With nvidia-smi -q I am getting information about GPU frequency. For RTX-3090 is:
Graphics : 1695 MHz
SM : 1695 MHz
Memory : 9751 MHz
Video : 1485 MHz
It seems that Memory frequency is a crazy number. Is it correct (9751 MHz)?
Or here its around 19,5GHZ.
|Memory Clock Effective
For A100 I am seeing:
Graphics : 765 MHz
SM : 765 MHz
Memory : 1215 MHz
Video : 705 MHz
It seems slow!
For GDDR memory, generally the “pumped” nature (relative to DDR) is included in that “clock”. For HBM2 memory, the bus behavior is fundamentally different. The bandwidth of HBM2 memory is something like clock x 2 x 1024 bits/stack x number of stacks. The bandwidth of GDDR memory is something like clock x 2 x bus width. So the calculations are similar (bits per stack x number of stacks is effectively bus width), and the GDDR “clock” is adjusted by the bits per transfer (“pumped”) to allow for a similar calculation.
RTX 3090 (not Ti) is reported to have ~936GB/s of total bandwidth, and a 384 bit wide bus (384 “lanes”), with 19.5Gb/s per bus lane. This 19.5 Gb/s number is exactly twice the 9751MHz reported memory “clock”. So the 9751MHz number is what the clock would be if it were dealing with DDR (“double-pumped”) memory of that width to deliver that bandwidth. However the actual clock is reported as 1219MHz, so the actual delivery of bits per lane is 8x the number of what you would expect for DDR, and that 8x number gives the multiplier to 9751MHz that you are reporting.

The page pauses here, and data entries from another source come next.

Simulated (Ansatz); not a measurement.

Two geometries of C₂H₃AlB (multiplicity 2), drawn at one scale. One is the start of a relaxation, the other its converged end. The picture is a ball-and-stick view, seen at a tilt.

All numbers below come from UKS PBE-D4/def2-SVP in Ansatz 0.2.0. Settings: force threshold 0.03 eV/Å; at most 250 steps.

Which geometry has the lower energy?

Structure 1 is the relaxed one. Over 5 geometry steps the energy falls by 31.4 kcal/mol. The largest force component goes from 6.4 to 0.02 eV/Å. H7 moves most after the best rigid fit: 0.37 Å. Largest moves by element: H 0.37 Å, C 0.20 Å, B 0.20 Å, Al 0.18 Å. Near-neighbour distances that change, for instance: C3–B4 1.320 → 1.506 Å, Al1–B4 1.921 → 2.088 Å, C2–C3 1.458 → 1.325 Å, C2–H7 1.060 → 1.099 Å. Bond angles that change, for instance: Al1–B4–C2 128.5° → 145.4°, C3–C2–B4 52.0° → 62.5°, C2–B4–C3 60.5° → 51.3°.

384 x 2 x 9751 / 8 = 936GB/s
5 stacks x 1024 bits/stack x 2 x 1215MHz / 8 = 1.555 TB/s (This is the 40GB A100 number - The 80GB A100 sku has higher clocks and therefore higher memory bandwidth.)
Stated another way, the GDDR memory system appears to transfer many bits per clock per lane (16, in this case) whereas the the HBM2 memory appears to only transfer 2 bits per clock per lane. The reason the two bus bandwidths are in the same ballpark, for almost the same clock, is that the HBM2 memory bus width is ~13x wider.
Side note: The tradeoffs of the two design styles, wide & slow for HBM and narrow & fast for GDDR, are significantly higher power consumption to drive the memory I/O pins in the case of GDDR (as beefy transistors are needed to switch fast; these also require more die area) and significantly higher cost for HBM (among other things, every “pin” costs money)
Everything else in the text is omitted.